4

I just set up a FreeNAS server with a terabyte drive. I want to only have one hard drive in each machine so I have been taking as much data as possible and sending it over the LAN to FreeNAS. I have noticed at least one file didn't copy properly and is now corrupt. (I am also noticing some strange permission issues, but that is another question.) Now that most of the data is over on the FreeNAS server, is there an automated way of verifying nothing else is corrupt?

I am not exactly sure how to describe how the file was corrupt. Basically it appeared to be a 178 megabyte video file, but when accessing it to play or even move, the windows machine accessing it gave a generic could not access error message. I used FreeNAS's web copy interface to move the file, once it was moved, the file was 76 megs, and could not be played.

Bob
  • 2,917
  • 5
  • 28
  • 32

2 Answers2

10

Always run:

cd /filesystem; \
find . -type f -exec md5sum {} \; >& /filesystem-md5.log

and then

cd /filesystem-new; \
md5sum -c /filesystem-md5.log

before and after copying a large amount of data.

You'll be surprised how much random data corruption you experience in the real world.

When you find a corrupt file, cmp -l badfile goodfile to attempt to understand the nature of the corruption.

This is why I beg for end-to-end integrity checking in all cases. Unfortunately filesystem and OS vendors do not take this seriously.

chwarr
  • 105
  • 6
carlito
  • 2,489
  • 18
  • 12
  • 2
    If serverfault allows it, I think this begs the question, what is a tool which will do this for me automatically? – Bob May 26 '09 at 21:55
  • +1 for mentioning md5sum. I just found this (rather old) question and would like to encourage everyone to follow carlito's advice and verify checksums of copied files. I even wrote myself a little tool to do just that, so I don't have to worry about forgetting a file (md5sum -c MD5SUMS obviously won't complain if there is an additional file because you forgot to put it in the MD5SUMS file). It takes some time to calculcate/verify the hashes, but it's worth it, because it basically shows you a list of all the files that have been corrupted. – basic6 Jun 27 '13 at 09:13
1

You can check Aide. I guess there's other integrity tools out there.
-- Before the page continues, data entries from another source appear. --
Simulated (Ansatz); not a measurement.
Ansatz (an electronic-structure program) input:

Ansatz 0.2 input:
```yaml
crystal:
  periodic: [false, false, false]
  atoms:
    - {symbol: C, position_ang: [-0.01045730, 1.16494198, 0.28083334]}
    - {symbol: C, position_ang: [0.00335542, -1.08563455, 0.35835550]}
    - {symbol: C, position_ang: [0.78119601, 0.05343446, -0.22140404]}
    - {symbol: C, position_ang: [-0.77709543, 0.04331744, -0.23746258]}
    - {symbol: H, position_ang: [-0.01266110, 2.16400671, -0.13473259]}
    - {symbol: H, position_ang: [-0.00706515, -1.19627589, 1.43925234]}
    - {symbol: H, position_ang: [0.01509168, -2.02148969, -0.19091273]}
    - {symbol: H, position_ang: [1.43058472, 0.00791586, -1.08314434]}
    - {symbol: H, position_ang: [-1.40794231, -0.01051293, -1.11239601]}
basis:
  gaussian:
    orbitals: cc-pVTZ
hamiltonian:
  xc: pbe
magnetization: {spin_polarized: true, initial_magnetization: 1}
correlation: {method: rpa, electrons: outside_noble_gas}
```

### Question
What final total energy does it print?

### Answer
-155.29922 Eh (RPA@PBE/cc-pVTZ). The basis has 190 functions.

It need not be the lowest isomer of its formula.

It creates a database from the regular expression rules that it finds from the config file. Once this database is initialized it can be used to verify the integrity of the files. It has several message digest algorithms (md5,sha1,rmd160,tiger,haval,etc.) that are used to check the integrity of the file. More algorithms can be added with relative ease. All of the usual file attributes can also be checked for inconsistencies. It can read databases from older or newer versions. See the manual pages within the distribution for further info. There is also a beginning of a manual.

bbigras
  • 276
  • 1
  • 7